Save Money On Expensive Board Games With These Self-Printed Alternatives
Christmas is coming, and that means getting together with friends and family around a good board game. But board games can be expensive, and many of you will only play them once or twice at most. Instead of buying something new this Yuletide, how about printing your own instead? Here’s my pick of 5 awesome printable games to suit all tastes, mostly drawn from personal experience, and BoardGameGeek’s extensive list of Print and Play games.
Be sure to check out Angela’s picks from February too, as none of these are repeated there.
Cards Against Humanity
A warped and decidedly adult version of the classic Apple to Apples, Cards Against Humanity is about as non-politically correct as they come. Religious types, children, the elderly, and anyone easily offended by anything should probably stay away. Players take it in turns to act as the Card Czar and choose one topic card – a kind of fill in the blanks – while others choose responses. The Card Czar shuffles and reads through all the cards, chooses their favorite, and the player is awarded a point.

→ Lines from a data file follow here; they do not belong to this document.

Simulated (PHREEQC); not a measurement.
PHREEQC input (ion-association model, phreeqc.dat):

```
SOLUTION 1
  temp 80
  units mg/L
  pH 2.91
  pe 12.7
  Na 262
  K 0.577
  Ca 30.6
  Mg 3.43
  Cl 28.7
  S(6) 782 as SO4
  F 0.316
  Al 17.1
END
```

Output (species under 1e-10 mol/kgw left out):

Here’s an idea of the gameplay from Beer and Board Games. And yes, it is NSFW.
You can even have a go online, though it’s not quite as hilarious without someone reading them out each time. I still wasted a good 30 minutes of time I was supposed to be using to write this article round-up though. And I won :)
Zombie in my Pocket
A solitaire game for those moments when grandma has way too much sherry, the kids are off playing with their new toys and your significant other has dozed off, Zombie in my Pocket – winner of the 2010 Golden Geek award – has you exploring a house and garden in an attempt to find and then bury the Zombie totem in the graveyard. Clever mechanics mean quite a varied experience with just a few cards, as time progresses the events on the cards change and are reshuffled.
Here’s a picture of it just as I lost (the figurine is mine, not printable obviously). I reached the graveyard, began to bury the totem, just as 6 zombies pounced on me. Despite having a board with nails to defend myself, I only killed 2 zombies, resulting in the loss of my remaining 4 health points, and complete Zombie takeover. A tense moment, indeed.
Grab the complete package here (login required) and print on just 4 sheets.
If you enjoy this kind of Zombie apocalypse – either solo or in groups – but find yourself wanting something more in-depth, I strongly suggest you check out the Zombicide miniatures board game, which I funded on Kickstarter last year. You can even design and print your own board layouts and scenarios with a free the level designer app.
Winner of 2011 Golden Geek Print and Play Award, The Thing is an unofficial narrative card game which closely resembles the 1982 horror movie. Some cards are gory and explicit, and is best played with 4 players. It’s an immense print job though, in full color, so strictly for fans and hardcore card gamers.
A 41 card deck that’s not so much a game as an open game system; there are in fact many different games you can play with the basic set, just as there are for regular playing cards. The Deckset is structurally quite different though, one defining aspect being that some cards have multiple suits. A full deck, and various rules can be downloaded here.
Here’s a good video overview of the system.
Pirates and Plunder
Described as Carcassonne for those who can’t afford the actual game, Pirates and Plunder is basically a clone of the famous tile-laying game. Pick a tile, place it in a valid location, and score points by claiming trade routes, ports and islands. However, it also adds some battle mechanics, so it’s not a complete rip-off. Definitely give it a go if you don’t already own Carcassonne – there are only about 5 sheets of tiles, plus a few more for tokens; though your blue and green ink might run out quickly. Download here.
That’s all from me today; I do hope you have (or have already had) a fantastic Christmas and get a chance to play some of these great games (with or without family, as you see fit). My personal pick would be cards against humanity, though you would certainly need the right audience for that, so best wait until granny has gone home. Also, apologies to my editors for having basically spent the entire day playing games.